The parser also doesn't read the prolog, which consists of an optional XML declaration and a likewise optional document type declaration, although, admittely, the XML declaration only contains information specific to the process of parsing the document itself (such as the XML version, or the character encoding), and the document type declaration defines such things as the stucture of the document and entities to be referenced by an entity reference, so it might not make sense for the parser that parses the XML data to also parse the prolog.



So now about what you have implemented:



  • There are several problems with this parser, the biggest of which seems to be that the parser takes it for granted that the document is well-formed and produces valid output even if the syntax of the XML document is invalid. For example, the parser does not check whether the name of an end tag matches the name of the corresponding start tag. Or when parsing attributes in a start tag, it does not check whether the character assumed to be "=" is indeed "=" when there's whitespace between the attribute name and the "=" sign. Likewise, the character assumed to be the opening quotation mark of the attribute value could as well be any other character. This means that the parser would treat <foo attributeName x ybar"> as equivalent to <foo attributeName = "bar">. It gets even worse with CDATA sections, because for all your parser cares, the input could contain garbage syntax like <![jklöä°some character data]]>, and it will treat it as if it were <![CDATA[some character data]]>.



  • Another problem are the character categories on which you base the decision of how to continue with the parsing process. For example, your method isWhiteSpace() checks the conditions described in the documentation of the method Character.isWhitespace(char). But this is not what counts as whitespace according to the XML specification. The XML specification only counts four Unicode characters as whitespace:



    • U+0020 SPACE

    • U+0009 CHARACTER TABULATION

    • U+000D CARRIAGE RETURN

    • U+000A LINE FEED

    So if an XML document contained a tag like <foo>, but with an U+2003 EM SPACE inserted between foo and >, then your parser would consider it legal XML syntax, when in fact the em-space would be illegal here, because it is neither whitespace nor a legal element name character.

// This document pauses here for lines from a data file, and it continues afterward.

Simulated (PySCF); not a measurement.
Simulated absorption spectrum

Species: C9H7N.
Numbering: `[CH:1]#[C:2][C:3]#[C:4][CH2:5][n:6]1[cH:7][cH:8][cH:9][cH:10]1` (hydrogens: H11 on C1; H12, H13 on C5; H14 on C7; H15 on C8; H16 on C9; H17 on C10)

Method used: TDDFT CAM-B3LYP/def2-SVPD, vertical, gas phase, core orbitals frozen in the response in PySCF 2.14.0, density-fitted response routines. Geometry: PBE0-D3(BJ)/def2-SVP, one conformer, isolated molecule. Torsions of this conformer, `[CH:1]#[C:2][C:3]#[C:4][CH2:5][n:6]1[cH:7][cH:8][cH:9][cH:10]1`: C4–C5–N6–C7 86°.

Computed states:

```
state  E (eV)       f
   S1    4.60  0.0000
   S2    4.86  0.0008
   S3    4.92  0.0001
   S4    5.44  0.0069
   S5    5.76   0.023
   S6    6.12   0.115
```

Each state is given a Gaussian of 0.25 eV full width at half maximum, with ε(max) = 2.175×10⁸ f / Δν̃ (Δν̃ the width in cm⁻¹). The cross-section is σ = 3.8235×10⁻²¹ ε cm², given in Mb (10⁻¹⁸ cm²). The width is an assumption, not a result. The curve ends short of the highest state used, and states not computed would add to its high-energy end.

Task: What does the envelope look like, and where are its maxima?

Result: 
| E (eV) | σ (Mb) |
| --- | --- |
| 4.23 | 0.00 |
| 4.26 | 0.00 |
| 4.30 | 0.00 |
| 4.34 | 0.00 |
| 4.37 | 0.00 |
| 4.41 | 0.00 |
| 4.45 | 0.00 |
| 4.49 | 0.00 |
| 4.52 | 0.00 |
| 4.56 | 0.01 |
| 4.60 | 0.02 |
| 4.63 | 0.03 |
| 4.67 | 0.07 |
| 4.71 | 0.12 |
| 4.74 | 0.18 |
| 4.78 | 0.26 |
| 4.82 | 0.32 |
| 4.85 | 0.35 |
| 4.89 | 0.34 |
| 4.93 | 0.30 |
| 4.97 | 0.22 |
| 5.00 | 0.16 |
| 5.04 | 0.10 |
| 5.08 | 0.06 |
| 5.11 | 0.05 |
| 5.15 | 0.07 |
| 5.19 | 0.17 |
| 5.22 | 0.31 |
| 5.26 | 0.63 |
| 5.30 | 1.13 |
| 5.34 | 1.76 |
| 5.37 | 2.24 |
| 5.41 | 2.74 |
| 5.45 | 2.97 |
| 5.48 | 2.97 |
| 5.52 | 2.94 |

    Similarly, you are not acknowledging the fact that an attribute name does not necessarily have to begin with a letter. It could also begin with a colon, an underscore, or some other exotic character that is not covered by Character.isLetter(), for example U+02EA MODIFIER LETTER YIN DEPARTING TONE MARK, "˪" (whatever that is).



    So how to rectify these issues? Since the XML specification so nicely provides regular expressions, you can simply imitate these regular expressions in the parser. While it would probably not be possible to parse the whole document with a single regular expression due to the possibility of nested tags with the same name, or siblings with the same name, you can at least write regular expressions for small units, like tags, which can also be composed of multiple regular expressions for even smaller, reusable units (like whitespace, name characters etc.). For example:



    String whitespace = "(?:[\x20\x09\x0d\x0a]+)";
    String nameStartCharacter = "(?:[:A-Z_a-z\xc0-\xd6\xd8-\xf6\xf8-\u02ff" +
    "\u0370-\u037d\u037f-\u1fff\u200C-\u200D\u2070-\u218F" +
    "\u2C00-\u2FEF\u3001-\uD7FF\uF900-\uFDCF\uFDF0-\uFFFD" +
    "\x10000-\xEFFFF])";
    String nameCharacter = "(?:" + nameStartCharacter + "|[-.0-9\xb7\u0300-\u036F\u203F-\u2040])";
    String name = "(?:" + nameStartCharacter + nameCharacter + "*)";
    String endTag = "(?:</(?<name>" + name + ")" + whitespace + "?>)";


    And to use endTag:



    Matcher endTagMatcher = Pattern.compile(endTag).matcher("</test>");
    System.out.println(endTagMatcher.matches()); // true
    System.out.println(endTagMatcher.group("name")); // "test"


    Note that I wrapped each regular expression inside a non-capturing group ((?:X)), so that appending a quantifier to it will always work on the whole expression (for instance, if nameCharacter were not wrapped in a group, the quantifier * appended to it in name would only apply to the character class to the right of | in nameCharacter).



    Of course, you can not use regular expessions with a char directly, so you would have to find a way around that. Maybe a CharBuffer can be of use, since it implements CharSequence, and unlike String.subSequence(int, int) and StringBuilder.subSequence(int, int), which create a new String, CharBuffer.subSequence(int, int) does not copy the char data but reads/writes through to the original CharBuffer.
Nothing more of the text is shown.